I Can Text You A Pile of Poo, But I Can’t Write My Name
Aditya Mukerjee digs into the problems inherent in having our digital representations of language governed by an elite group whose dues are expensive, comprised of predominantly white, predominantly male, predominantly American and Western European members.
Gayatri Chakravorty Spivak has written, ‘The subaltern cannot speak’. They are structurally prohibited from having any dialogue – even an unbalanced one – with the very powers that oppress them. Access to digital tools that respect our languages is crucial to communicating in the Internet age. The power to control the written word is the ability both to amplify voices and to silence them. Anyone with this power must wield it with caution.
The makeup of the Unicode Consortium is available to the public, so there is at least some transparency there. In some ways, this strikes me as closer to how French or German are governed as languages.
I generally imagine that I prefer that there isn’t really a “standard” English, allowing for a flexibility in “correctness” which I feel is valuable to the me as a speaker and as a writer.

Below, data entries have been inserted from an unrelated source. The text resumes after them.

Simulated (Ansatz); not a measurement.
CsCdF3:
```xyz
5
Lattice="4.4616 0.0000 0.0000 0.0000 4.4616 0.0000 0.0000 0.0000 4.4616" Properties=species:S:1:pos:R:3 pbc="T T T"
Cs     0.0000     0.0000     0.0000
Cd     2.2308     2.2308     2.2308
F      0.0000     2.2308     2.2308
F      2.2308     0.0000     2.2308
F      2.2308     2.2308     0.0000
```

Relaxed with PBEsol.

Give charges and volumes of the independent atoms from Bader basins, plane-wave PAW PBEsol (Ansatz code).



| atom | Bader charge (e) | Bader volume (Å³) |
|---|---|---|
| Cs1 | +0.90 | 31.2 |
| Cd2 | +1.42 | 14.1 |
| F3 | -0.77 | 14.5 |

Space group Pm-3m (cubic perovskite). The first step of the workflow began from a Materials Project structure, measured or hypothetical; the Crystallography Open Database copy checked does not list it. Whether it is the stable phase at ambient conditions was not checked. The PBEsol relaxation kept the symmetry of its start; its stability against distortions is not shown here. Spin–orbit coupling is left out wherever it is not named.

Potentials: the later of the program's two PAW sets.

Of course, there really is a standard, it’s just harder to pin down because there’s no one organization or website devoted to it. But it’s still there, and structurally just as problematic as the Unicode Consortium, but without any of the transparency. David Foster Wallace captured it in Tense Present:
I don’t know whether anybody’s told you this or not, but when you’re in a college English class you’re basically studying a foreign dialect. This dialect is called ‘Standard Written English. … From talking with you and reading your essays, I’ve concluded that your own primary dialect is [one of three variants of SBE common to our region]. Now, let me spell something out in my official Teacher-voice: The SBE you’re fluent in is different from SWE in all kinds of important ways. Some of these differences are grammatical — for example, double negatives are OK in Standard Black English but not in SWE, and SBE and SWE conjugate certain verbs in totally different ways. Other differences have more to do with style — for instance, Standard Written English tends to use a lot more subordinate clauses in the early parts of sentences, and it sets off most of these early subordinates with commas, and, under SWE rules, writing that doesn’t do this is “choppy.” There are tons of differences like that. How much of this stuff do you already know?
…
I’m respecting you enough here to give you what I believe is the straight truth. In this country, SWE is perceived as the dialect of education and intelligence and power and prestige, and anybody of any race, ethnicity, religion, or gender who wants to succeed in American culture has got to be able to use SWE. This is How It Is. You can be glad about it or sad about it or deeply pissed off. You can believe it’s racist and unjust and decide right here and now to spend every waking minute of your adult life arguing against it, and maybe you should, but I’ll tell you something: If you ever want those arguments to get listened to and taken seriously, you’re going to have to communicate them in SWE, because SWE is the dialect our country uses to talk to itself. African Americans who’ve become successful and important in U.S. culture know this; that’s why King’s and X’s and Jackson’s speeches are in SWE, and why Morrison’s and Angelou’s and Baldwin’s and Wideman’s and West’s books are full of totally ass-kicking SWE, and why black judges and politicians and journalists and doctors and teachers communicate professionally in SWE. Some of these people grew up in homes and communities where SWE was the native dialect, and these black people had it much easier in school, but the ones who didn’t grow up with SWE realized at some point that they had to learn it and become able to write in it, and so they did. And [INSERT NAME HERE], you’re going to learn to use it, too, because I am going to make you.